Now, two weeks later, crowds of curious pilgrims are still flocking to the gable wall in Ballina, Co Mayo, where 'our Lord' reportedly appeared in a small, working-class housing estate.
On the evening of 3 May, Cheryl Muldoon (24) and her mother Caroline were sitting at home when, they claim, the face of Christ appeared on the wall of a neighbouring building.
Since making the apparition public, the family has become the centre of local attention and the target of accusations that they have pulled some kind of stunt.
"It's no hoax or anything. We are not looking for anything," Caroline told the Sunday Tribune.
"As you can see we are in a down trodden estate and they [the houses] are all condemned. Nobody in this place is looking for anything."
Word of the alleged sighting quickly spread and hundreds of people have since shown up to see the apparition for themselves. Even now, with the fuss having died, up to 10 people a day are visiting the estate.
"Some people are coming up at six thirty in the morning," said Caroline Muldoon. "Over the weekend there was an awful lot on the Sunday. There was a constant stream but not as much now."
Everybody in Muldoon's family claims to have seen something on the gable wall, but there are a variety of experiences.
Muldoon recalled: "The night before [my daughter] had had a few drinks, and she was just sat on the chair in the kitchen and I kept looking at her and she looked afraid or something.
"Then she stood up and said 'Ma, would you think I was imagining things because I had a few drinks the night before?' and I said why?
"She said would you look over at the gable on the wall of the house and I looked over. She said 'what do you see?' and I said, well it looks like our Lord's head and she said 'well I see the same'."
The Muldoons say they are happy their vision has been witnessed by others and that no matter what anyone else believes they have their faith in what they saw.
Parish priest Fr Brendan Hoban was reluctant to discuss the situation but told the Sunday Tribune: "As far as we are concerned there is nothing in it. These things happen all over the place."

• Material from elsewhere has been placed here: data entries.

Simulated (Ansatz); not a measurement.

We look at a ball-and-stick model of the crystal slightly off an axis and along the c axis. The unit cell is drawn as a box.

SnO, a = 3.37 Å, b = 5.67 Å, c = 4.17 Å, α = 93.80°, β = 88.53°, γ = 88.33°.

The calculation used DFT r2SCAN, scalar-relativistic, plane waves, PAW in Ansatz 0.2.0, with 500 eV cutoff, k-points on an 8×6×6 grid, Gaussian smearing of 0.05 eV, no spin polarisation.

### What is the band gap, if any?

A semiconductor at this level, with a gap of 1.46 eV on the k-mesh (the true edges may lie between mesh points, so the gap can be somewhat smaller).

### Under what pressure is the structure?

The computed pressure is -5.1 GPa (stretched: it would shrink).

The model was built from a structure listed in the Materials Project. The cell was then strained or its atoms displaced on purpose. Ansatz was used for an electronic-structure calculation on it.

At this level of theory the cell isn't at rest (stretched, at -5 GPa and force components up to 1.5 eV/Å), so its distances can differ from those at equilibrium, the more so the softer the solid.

Elaborating slightly more for local media a few days earlier, he reflected: "Credulous and sometimes pious people seem to be more susceptible to such imaginings – but imaginings they are.
"A characteristic too is that people undergoing some kind of trauma or caught in the slipstream of other people's trauma can more easily imagine signs and messages," he said.
"Invariably, after a few weeks and all of the excitement, it becomes no more than a memory."